Love notes from the Man
I socked it all away today.
On December 1, 2011, I will re-enter that American minority that, firstly, has access to a retirement plan and, secondly, contributes to it. I will certainly be among a very tiny percentage that contributes all his or her income to savings.
You read it correctly: I am putting all my take home pay into my 401k. Because:
- I will have only been eligible for one month this year.
- I could use the tax dodge.
- It’s only about a fifth of the annual maximum allowed contribution.
- I will publicly admit that, in some way out of childhood, the kind of privation involved with saving has always been pleasurable.
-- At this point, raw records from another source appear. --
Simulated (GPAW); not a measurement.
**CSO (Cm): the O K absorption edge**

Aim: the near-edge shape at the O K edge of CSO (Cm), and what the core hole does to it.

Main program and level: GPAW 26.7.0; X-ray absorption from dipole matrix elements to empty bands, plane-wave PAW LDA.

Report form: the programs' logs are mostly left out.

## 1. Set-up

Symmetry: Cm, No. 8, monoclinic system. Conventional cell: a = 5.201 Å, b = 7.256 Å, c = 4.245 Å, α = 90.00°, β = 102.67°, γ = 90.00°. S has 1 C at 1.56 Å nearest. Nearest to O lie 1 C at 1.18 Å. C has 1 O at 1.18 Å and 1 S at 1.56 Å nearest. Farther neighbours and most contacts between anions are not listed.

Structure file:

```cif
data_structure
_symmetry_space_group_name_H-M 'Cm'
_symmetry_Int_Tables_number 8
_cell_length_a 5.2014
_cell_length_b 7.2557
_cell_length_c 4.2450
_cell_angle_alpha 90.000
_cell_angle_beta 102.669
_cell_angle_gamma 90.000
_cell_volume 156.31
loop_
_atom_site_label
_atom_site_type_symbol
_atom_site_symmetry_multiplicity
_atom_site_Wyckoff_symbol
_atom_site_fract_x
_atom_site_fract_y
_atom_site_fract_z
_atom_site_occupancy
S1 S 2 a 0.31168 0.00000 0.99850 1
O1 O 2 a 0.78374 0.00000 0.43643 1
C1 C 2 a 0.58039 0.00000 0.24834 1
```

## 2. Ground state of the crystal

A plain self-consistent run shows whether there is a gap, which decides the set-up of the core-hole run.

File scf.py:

Some will find this extreme. I never have, but I was also the kind of person who opened his first IRA at nineteen. I had made enough money as an ‘independent contractor’ that I was horrified at having to pay tax. My parents’ accountant suggested the IRA would give me money back, and my course was set.
I had always tended toward saving in childhood. Birthday and Christmas money came so infrequently it might as well have been random, or at least seemed so from a child’s glacial flow of time. I remember a Saturday morning my dad gave me ten dollars and a deep unease when it was mostly gone before noon.
The turning point was some anonymous summer morning, eighth grade or so: I remember dark halls and the unrelenting dorkiness of bad clothes and cheap Sears sneakers. I was aiming to be an A/V assistant the next year and was caught up in a friend’s preoccupation with wow and flutter, three-letter projector bulb codes, and perfectly white reel-to-reel tape boxes. I collected Radio Shack catalogs and had the kind of familiarity with them better spent on diaries or Jonathan Livingston Seagull. The full-color spreads were attractive and interesting and somehow unreal, pointing to a world of interesting objects that could be controlled with magic. More mundane was the hi-fi accessories, which I could use to enhance my four-in-one Montgomery Wards stereo.
On this summer day, overdressed and uptight and superior as usual, I had gone with my mother into town–not Fort Worth, which I considered a false city but as close to the real thing as could be had, but little Burleson, caught half-metamorphosed from rural farm town to suburban nowhere. One shopping strip concentrated Wal-Mart, Eckerd’s Drug, and Winn-Dixie within walking distance. Radio Shack was between them all, right next to Mama’s Pizza. I spent twenty bucks in the air-conditioned, electric-cardboard ozone smell of Enercell batteries, RC trucks and TRS-80 computers. It was hardly more than a retrieval operation, having settled on the desired items from the catalog and weekly newspaper circular. I never thought much of why there was always a different manager to take my money, but this one was pleasant. I remember him encouraging my interest in computers, very different from the chilled enthusiasm of others. I walked out into that blazing sun with that plastic Radio Shack bag and was one smart cookie.
In my room I dumped the loot out of the bag. Among the items I can only really remember a foam turntable mat. It went on top of the rubber turntable surface and provided “sonic isolation”.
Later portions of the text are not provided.